Can Syria and Libya finally forge an effective alliance?

by Paul Iddon

On a tactical level, the Syrian civil war is increasingly being exported to Libya, where thousands of Syrian men have been recruited during the last year for Libya’s warring sides. Turkey sent former rebels who fought in Syria against the Assad regime to fight under the banner of the UN-recognized Government of National Accord (GNA). They make up the majority of Syrian-descended fighters in Libya. According to USAFRICOM, Turkey deployed between 3,500 and 3,800 Syrian fighters to Libya during the first three months of 2020. On the other hand, Syrian soldiers recruited by Russia are fighting on the side of General Khalifa Haftar’s Libyan National Army (LNA). According to relatives of these soldiers, many of them had served in the pro-Assad National Defense Forces and were told they were going to guard oil installations in Libya. However, this could also be an excuse, because mercenary service in Libya – no matter which side – is frowned upon in the Syrian public despite the lucrative financial opportunities. USAFRICOM even assumes that the 300-400 Syrian fighters on the LNA side are former Syrian opposition rebels who agreed to fight in Libya in exchange for $1,000 per month and clemency from the Assad regime. (Kareem Fahim and Zakaria Zakaria, “These Syrian Militiamen Were Foes in Their Civil War. Now They Are Battling Each Other in Libya“, Washington Post, June 25, 2020).

On the political level, relations between the Assad regime and the LNA are growing, given the increased convergence of interests both share in the region, particularly their mutual opposition to Turkey. In early March 2020, a delegation from the LNA visited Damascus to open an embassy and declared both powers’ joint interest to “confront Turkish interference and aggression against both countries”. (“Assad joins forces with Libya’s rogue general Haftar to combat ‘Turkish aggression’“, The New Arab, March 2, 2020). The visit came as Syrian President Bashar al-Assad was fighting the Turkish military and its militia proxies in Syria’s northwest Idlib governorate in the most severe clashes between Syria and Turkey to date. In Libya, too, the fighting has intensified with Turkey backing the GNA’s “Operation Peace Storm” to help the group push the LNA away from Tripoli. (Paul Iddon, “Peace Storm: Turkey tries to turn the tables in Libya“, Ahval News, April 16, 2020). The UAE, another backer of the LNA, has also been working toward normalizing ties with the Assad regime and supports Turkey’s various opponents in the wider region. It is in this context that relations between Assad and Haftar are increasing. 

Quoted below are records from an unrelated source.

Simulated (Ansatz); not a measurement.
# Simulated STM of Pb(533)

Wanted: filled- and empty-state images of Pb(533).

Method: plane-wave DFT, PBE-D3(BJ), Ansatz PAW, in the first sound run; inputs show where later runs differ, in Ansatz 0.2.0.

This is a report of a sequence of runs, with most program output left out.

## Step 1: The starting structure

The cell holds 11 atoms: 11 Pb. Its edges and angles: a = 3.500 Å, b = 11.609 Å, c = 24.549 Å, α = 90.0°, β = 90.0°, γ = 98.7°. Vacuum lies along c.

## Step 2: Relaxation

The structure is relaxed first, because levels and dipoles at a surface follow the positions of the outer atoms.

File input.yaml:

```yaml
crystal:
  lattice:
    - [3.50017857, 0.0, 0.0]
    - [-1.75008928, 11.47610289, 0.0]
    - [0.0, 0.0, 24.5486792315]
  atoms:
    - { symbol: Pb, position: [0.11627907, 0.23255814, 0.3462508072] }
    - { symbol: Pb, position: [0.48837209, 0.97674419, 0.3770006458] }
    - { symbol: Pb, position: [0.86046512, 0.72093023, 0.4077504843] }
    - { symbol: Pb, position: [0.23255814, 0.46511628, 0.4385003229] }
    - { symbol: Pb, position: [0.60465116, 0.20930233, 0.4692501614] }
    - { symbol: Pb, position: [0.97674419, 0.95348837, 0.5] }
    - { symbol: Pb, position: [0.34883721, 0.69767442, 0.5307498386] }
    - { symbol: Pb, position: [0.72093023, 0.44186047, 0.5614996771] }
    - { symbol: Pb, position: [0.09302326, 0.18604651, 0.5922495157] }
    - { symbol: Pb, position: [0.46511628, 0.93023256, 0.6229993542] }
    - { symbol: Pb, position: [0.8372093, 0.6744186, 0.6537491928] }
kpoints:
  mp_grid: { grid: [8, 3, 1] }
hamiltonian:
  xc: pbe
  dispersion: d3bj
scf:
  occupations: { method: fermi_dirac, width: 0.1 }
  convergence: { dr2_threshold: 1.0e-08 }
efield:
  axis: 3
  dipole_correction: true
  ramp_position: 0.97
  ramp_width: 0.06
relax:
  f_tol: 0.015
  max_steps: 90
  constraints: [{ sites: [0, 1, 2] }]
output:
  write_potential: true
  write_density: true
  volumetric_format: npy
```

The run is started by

(Infographic by TheNewArab, added to this article by offiziere.ch)

Assad, who needs oil to bolster his bankrupt regime, most likely welcomes the LNA as an ally. While the extent of their cooperation against Ankara on both battlefields has yet to be seen, an Assad-Haftar alliance against Turkey might not prove all that extensive or significant if Syria and Libya’s past efforts to establish close ties and cooperate on a range of issues are anything to go by. In the mid-20th century, there were numerous efforts by the various Arab states of the Middle East and North Africa to unite into one powerful cultural-economic-military-political entity. This dream of pan-Arabism was never realized. The closest it came was the short-lived political union between Egypt and Syria, the United Arab Republic (UAR), which only lasted from 1958 until the latter’s secession in 1961. Despite that failure, several prominent Arab states held subsequent negotiations and summits aimed toward establishing a unitary Arab state or at least a federation of Arab states. 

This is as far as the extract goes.